I take a wide berth around the rural road locals call “Snake Road” a few weeks in the fall and a few weeks in the spring when snakes migrate across the road en masse. I mean, you don’t wanna run over than many snakes on account of the ecosystem and such. And, if you’ve never had dead snake smell on your car wheels you don’t want it. It’s not pleasant and ain’t easy to get rid of. I don’t want to be near snakes. I have unnatural, unreasonable fears. No matter how much I have or do or could educate myself on them, I think I’d still avoid Snake Road.
The road’s real name is LaRue Road but no one calls it that.
I have this unnatural fear of snakes for many reasons. Snake Road is in Southern Illinois, which is practically Western Kentucky. All my fears emanate over 600 miles away where I grew up in Texoma, where Southern Oklahoma meets North Texas.
In a story that happened before I could remember but has been told enough I do remember it I was running across the yard when I was three or less and stepped on a copperhead that coiled my leg and inched up my leg and was gonna strike my crotch but my daddy acted just quick enough to hit its head and knock it dead with an axe handle that was laying in the yard.

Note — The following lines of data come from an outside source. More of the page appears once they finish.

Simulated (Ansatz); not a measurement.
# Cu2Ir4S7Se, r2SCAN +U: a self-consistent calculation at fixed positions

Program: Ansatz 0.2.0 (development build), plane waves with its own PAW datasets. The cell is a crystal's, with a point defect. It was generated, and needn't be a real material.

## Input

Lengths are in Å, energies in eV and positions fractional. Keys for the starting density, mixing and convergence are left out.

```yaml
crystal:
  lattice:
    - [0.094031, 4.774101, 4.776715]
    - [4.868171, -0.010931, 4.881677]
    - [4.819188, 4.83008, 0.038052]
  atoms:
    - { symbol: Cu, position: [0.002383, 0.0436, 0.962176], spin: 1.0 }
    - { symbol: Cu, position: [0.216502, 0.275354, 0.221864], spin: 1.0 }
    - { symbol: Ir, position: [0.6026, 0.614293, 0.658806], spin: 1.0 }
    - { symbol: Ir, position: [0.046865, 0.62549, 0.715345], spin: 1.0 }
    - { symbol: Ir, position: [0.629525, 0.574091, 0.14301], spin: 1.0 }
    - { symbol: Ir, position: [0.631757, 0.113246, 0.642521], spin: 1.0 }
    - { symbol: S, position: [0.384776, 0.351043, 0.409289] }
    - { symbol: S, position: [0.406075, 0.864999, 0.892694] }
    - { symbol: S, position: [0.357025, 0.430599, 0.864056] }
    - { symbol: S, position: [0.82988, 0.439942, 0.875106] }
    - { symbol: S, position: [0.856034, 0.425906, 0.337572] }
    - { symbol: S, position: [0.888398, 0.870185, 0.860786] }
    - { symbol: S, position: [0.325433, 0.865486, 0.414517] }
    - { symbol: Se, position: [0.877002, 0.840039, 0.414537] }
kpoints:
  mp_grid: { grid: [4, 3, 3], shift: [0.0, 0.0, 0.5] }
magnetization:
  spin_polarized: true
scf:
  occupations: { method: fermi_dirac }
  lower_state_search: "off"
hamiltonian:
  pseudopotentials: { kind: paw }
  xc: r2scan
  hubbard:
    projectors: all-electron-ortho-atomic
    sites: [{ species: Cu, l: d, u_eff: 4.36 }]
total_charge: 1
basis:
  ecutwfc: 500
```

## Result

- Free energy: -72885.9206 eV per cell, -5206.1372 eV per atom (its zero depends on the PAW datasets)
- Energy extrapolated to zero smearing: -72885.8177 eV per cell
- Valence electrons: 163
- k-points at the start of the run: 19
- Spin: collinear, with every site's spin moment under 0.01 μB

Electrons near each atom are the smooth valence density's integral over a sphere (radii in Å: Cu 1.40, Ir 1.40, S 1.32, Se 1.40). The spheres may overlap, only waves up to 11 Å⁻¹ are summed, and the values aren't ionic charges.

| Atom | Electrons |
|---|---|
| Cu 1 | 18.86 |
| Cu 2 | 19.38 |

The first encounter I remember remember happened because my stepdaddy had a business where he’d buy peanuts off farmers and dry and store ‘em in a warehouse he built ‘til they were just right then he’d sell ‘em to a bigger company that sold them to even bigger companies to make peanut M&Ms and candy bars with. So we’d have this big mountain of peanuts at my stepdad’s warehouse and you’d hafta climb the mountain of peanuts and shovel and rake ‘em so the peanuts didn’t clump up and get moldy while they were drying out. Since I was little they’d have me tuck my jeans into my boots and climb on up there but I didn’t mind that chore because it was fun because when you were done you could take a big slide and tumble down peanut mountain. Only this one time when I’m up there guys from down below who work for my stepdad yell out “Snakes!” and I look and three black snakes are coming down the peanut mountain. I hauled ass, running knee deep down peanut mountain and didn’t stop at the bottom for the snakes to catch me.
For about ten years after that I had a recurring nightmare that my stepfather hired these three snakes to work at the company, literal big snakes and not metaphorical ones. And in the dream I’m trying to yell at everybody “what did you hire these snakes for, they’re snakes!” but it’s a nightmare so everything comes out as a whispershout and no one hears me or pays attention. In the dream the snakes are the bad kind and they kill you, no joke this was my dream, by biting you in the crotch. The nightmare kept on recurring, I reason, because I always woke up during the part just before they bit my crotch. Then one night many years after my stepfather’s company was shuttered due to a lack of government subsidy for peanuts and a few years after he and my mom divorced I was having this same damn dream and I woke up in a gasp just before one of the snakes bit. I sat up and muttered to myself that it was just a damned dream. I fell back asleep and right back into the nightmare. Only when the snake bit down on my crotch I didn’t wake, I looked down at the snake and said aloud in the dream in a clear voice, “It’s just a damned dream” and I didn’t die in the dream. And I haven’t had it since.
But that’s just like two reasons I’m terrified of snakes.
That stepdaddy had a big 160 acre farm we weren’t allowed to inherit because we weren’t blood, not that it mattered anyway because mom divorced him. Seemed every other year we had these huge water moccasin infestations because we had so many creeks and three big free CCC water tanks dug on the property and it got so hot and muggy there. We had to carry pistols and watch our step and shoot lots of snakes to not get bit. Snakes that rotted and smelled terrible. One day I bounced into the chicken coop where unbeknownst to me my stepdaddy was firing on a snake with a baby chick in its mouth and he missed and the bullet ricocheted and I felt the heated wind of the bullet as it buzzed across the bridge of my eleven year old nose and lodged in the wallboard by my face.
Snakes are full of potential dangers.
My stepgrandma Essie killed snakes every which way. I saw her chop heads off with shovels, hoes, and spades. I saw her shoot several. Once, a copperhead was curled up in the old metal fan in that same chicken coop. She turned the fan on and watched it chop that copperhead to bits, me standing behind her. She was a snake champion killer and I tried to be just as good a snake killer. I was gonna get them before they got me. I ain’t no baby chick.
We lost a good blue heeler and a shitty black lab to snakes on that farm. No one lives there now and it grows more and more wild with weeds. I bet the moccasins have run amok.
No one lives there now because the two surviving brothers, my exstepdad and his oldest brother, got in a fight they couldn’t get over and my exstepdad poisoned all the cows and killed ‘em. They all keeled over and went stiff and tongue-lolled same as if they were snake bit out there in the hot sun. Essie is still alive but she’s in a nursing home so the place just sits.
It sits and, in my mind, swells with snakes. So I still fear, unreasonably. And even if the nightmares are gone, I still don’t go near Snake Road.